The Widow or Vdova as it’s known in its native Russia is the most recent in a wave of horror films to reach North America. Films like Mermaid: The Lake of the Dead, The Bride, and the sci-fi horror hybrid Sputnik to name a few.
A series of title cards tell us that more than 300 people disappear in the forests around St. Petersburg every year. Some are found dead, and naked. Some are never found. This is intercut with interviews with locals talking about feeling a presence in the woods, one they refer to as The Lame Widow.

From there we jump in with a search and rescue unit led by Victoria (Viktotiya Potemina)and Andrey (Konstantin Nesterenko). When their train exercise becomes the real thing Kristina (Anastasiya Gribova) the reporter accompanying them.is excited to have a real story to cover. Two boys went into the woods, the younger one returned in a state of shock. Their mission is to find his older brother Nikita (Oleg Chugunov, The Blackout). Instead, they find a woman (Margarita Bychkova), naked and in shock.
While I’ve seen The Widow referred to as a found footage film it isn’t. The film does use plenty of POV footage from the team’s helmet cams, but much of it is conventionally shot. Director Ivan Minin and his co-writers Natalya Dubovaya and Ivan Kapitonov (the latter two having collaborated on Baba Yaga: Terror of the Dark Forest and Dark Spell among others) have taken the 2017 disappearance of an S&R team and “recreated” what allegedly happened. Which makes an overheard radio news broadcast mentioning “former President Trump” being indicted for fraud seem a bit out of place.

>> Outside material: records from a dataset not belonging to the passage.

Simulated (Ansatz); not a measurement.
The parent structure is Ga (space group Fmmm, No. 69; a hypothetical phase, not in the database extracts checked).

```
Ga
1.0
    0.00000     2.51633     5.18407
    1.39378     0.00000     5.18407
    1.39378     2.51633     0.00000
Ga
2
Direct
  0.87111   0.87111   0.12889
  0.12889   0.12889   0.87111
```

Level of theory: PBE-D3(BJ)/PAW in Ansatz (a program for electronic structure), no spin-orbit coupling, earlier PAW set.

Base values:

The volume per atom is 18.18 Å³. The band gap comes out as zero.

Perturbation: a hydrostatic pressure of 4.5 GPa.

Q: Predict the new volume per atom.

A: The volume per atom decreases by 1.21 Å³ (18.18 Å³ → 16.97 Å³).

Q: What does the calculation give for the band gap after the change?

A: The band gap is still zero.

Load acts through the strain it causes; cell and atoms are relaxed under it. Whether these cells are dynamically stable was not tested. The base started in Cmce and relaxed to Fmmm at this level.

The first half-hour or so plays out like an adventure film as we meet the crew and they head into the woods. The biggest hazard they face is the very unsupernatural problem of their truck bogging down in the mud. Until they find the road blocked and the woman wakes up and recounts the tale of The Lame Widow. She was a local woman who killed her abusive husband and was drowned in a pit full of mud by villagers. Now she haunts the woods using black magic to take her revenge.
Once it finally gets around to being scary, The Widow does make good use of its dark forest setting and some odd straw figures to build atmosphere. Unfortunately, it’s woefully slow to capitalize on it, preferring to keep everyone wandering around in the dark Blair Witch style.
It’s not until around the fifty-minute mark that anything definitively supernatural happens, and it’s nothing particularly frightening. In its last twenty minutes, The Widow tries to make up for the wait. In an ironic, or is that meta, touch the climax is kicked off by footage from a cell phone they found in the woods. But the brief flurry of activity it sets off isn’t worth the wait.

There’s nothing wrong with a film being a slow burn, but The Widow never catches fire. It’s a smouldering ember, all atmosphere and no payoff. The real villain isn’t The Lame Widow, it’s the lame script. It spends way too much time teasing us with possibilities it never actually follows through on. Then when something does happen, it’s underwhelming.
Shout! Factory Will release The Widow in the US and Canada on March 30th. The Blu Ray and DVD will have both a subtitled and a dubbed print. I saw the dubbed cut, and while it probably didn’t help matters I can’t imagine subtitles would have made much difference. Now if the creature from the poster had made an appearance, that would have been a different matter.
Watched both language versions. The Russian soundtrack lends it some sense of authenticity and made it watchable for me in a docudrama kind of way.